As students fill the city’s schools again, after more than a year of remote instruction, educators have been working to revive the traditional classroom experience as best they can. However, one Lehman professor is urging pre-K-12 school leaders in urban areas to leave some of those traditions—namely those she argues fail to support Black and Latinx children’s education—behind.

In her new book, Radical Care (Teachers College Press, 2021), Rosa L. Rivera-McCutchen, an associate professor in the Leadership Studies Programs at Lehman, argues that while many well-meaning educators in schools that largely serve Black and Latinx children say they "care about students," too often, their classroom approach limits rather than empowers them. 

The same is true on a larger scale, she writes, with mainstream education reforms that embrace surface-level changes like school size but miss the bigger picture of how structural racism shapes the schooling experiences of Black and Latinx students. 

Rivera-McCutchen has devoted her 20-year career to improving urban school systems, first as a 9th-grade high school teacher in the Bronx and later as an education researcher. What's needed today, she said, is a reimagined and radical definition of "care."  

To that end, she offers a framework with five calls to action: adopting an antiracist stance, cultivating authentic relationships, believing in students' and teachers' capacity for excellence, leveraging power strategically, and embracing a spirit of radical hope. In practice, she said, that could include everything from performing equity audits to ensure that a school's curricula, discipline measures, and teacher assignments align with antiracist mores to working with staff to better appreciate the local community's history. 

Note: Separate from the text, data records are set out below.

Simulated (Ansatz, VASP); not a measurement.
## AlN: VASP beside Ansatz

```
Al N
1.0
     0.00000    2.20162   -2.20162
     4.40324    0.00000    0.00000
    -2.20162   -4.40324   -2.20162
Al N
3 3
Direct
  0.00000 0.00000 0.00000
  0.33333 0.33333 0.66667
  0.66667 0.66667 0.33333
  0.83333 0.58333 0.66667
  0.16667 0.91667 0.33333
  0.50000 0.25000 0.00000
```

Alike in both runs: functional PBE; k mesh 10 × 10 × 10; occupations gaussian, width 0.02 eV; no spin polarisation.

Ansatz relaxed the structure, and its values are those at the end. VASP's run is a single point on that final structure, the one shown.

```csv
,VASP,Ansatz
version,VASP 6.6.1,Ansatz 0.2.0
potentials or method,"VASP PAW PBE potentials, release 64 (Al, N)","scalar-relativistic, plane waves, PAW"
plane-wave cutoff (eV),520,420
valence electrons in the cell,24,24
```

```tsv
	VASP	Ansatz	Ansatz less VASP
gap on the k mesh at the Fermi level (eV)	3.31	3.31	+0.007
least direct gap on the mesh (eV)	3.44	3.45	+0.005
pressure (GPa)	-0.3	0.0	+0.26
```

Rivera-McCutchen is poised to discuss her book at several events this fall, including a talk hosted by Montclair University on Thursday, October 21, and another hosted by the Urban Education Ph.D. Program at the Graduate Center on Tuesday, Oct. 26. Here, we asked her a few questions about her research and how school leaders can better serve Black and Latinx students.

 

In the book, you introduce the idea of radical care and also its opposite, limiting care. How would you explain the difference between the two?

Limiting care ignores structural inequities that can only be dismantled through deep and sustained work. One form of limiting care is characterized by pity and lowered expectations ostensibly in the service of children. For example, educators may focus on what's standing in the way of the child being successful and, in the interest of supporting them, make it easier for students to be "successful" by asking them to do less or by accepting mediocrity. Or there may be an unwillingness to acknowledge race and difference, and without engaging with race and racism, the conditions of institutional and systemic racism cannot be disrupted. 

At the heart of radical care is antiracist leadership, which provides a lens for understanding how structural racism shapes the schooling experiences of Black and Latinx students. That helps school leaders think beyond superficial changes, which is where most school reform tends to happen. Transforming structures is important, but without spending enough time thinking about the underlying ethic driving the changes, we run the risk of simply reproducing the same inequities but with a different twist.  

Do you see your five pillars of radical care operating like critical race theory (CRT), examining education as it intersects with issues of race in the U.S. and challenging mainstream America's approach to educational equity?

While I am not a CRT scholar, there is so much value in CRT, and it has certainly informed my research and practices as an educator. Race should be a part of all conversations about education in this country. Given that our country has never really come to terms with our racial legacy honestly and thoughtfully, we must understand that racism is embedded and baked into the fabric of all our institutions, including schools. This is not necessarily about one's individual racist actions; radical care demands that we focus on how our institutions are set up to reinforce racist practices and outcomes. This is critical to understand because, too often, liberal-minded individuals do not examine their roles within these systems and fail to disrupt their own oppressive practices. 

Is radical care only applicable to urban school systems?

I believe the components of radical care are generally applicable to transforming social systems where people have been underserved or marginalized. These are transformational shifts that require a critique of the oppression that is reproduced when unchallenged. The radical care framework provides a path for examining and working within those systems to achieve equitable access and outcomes.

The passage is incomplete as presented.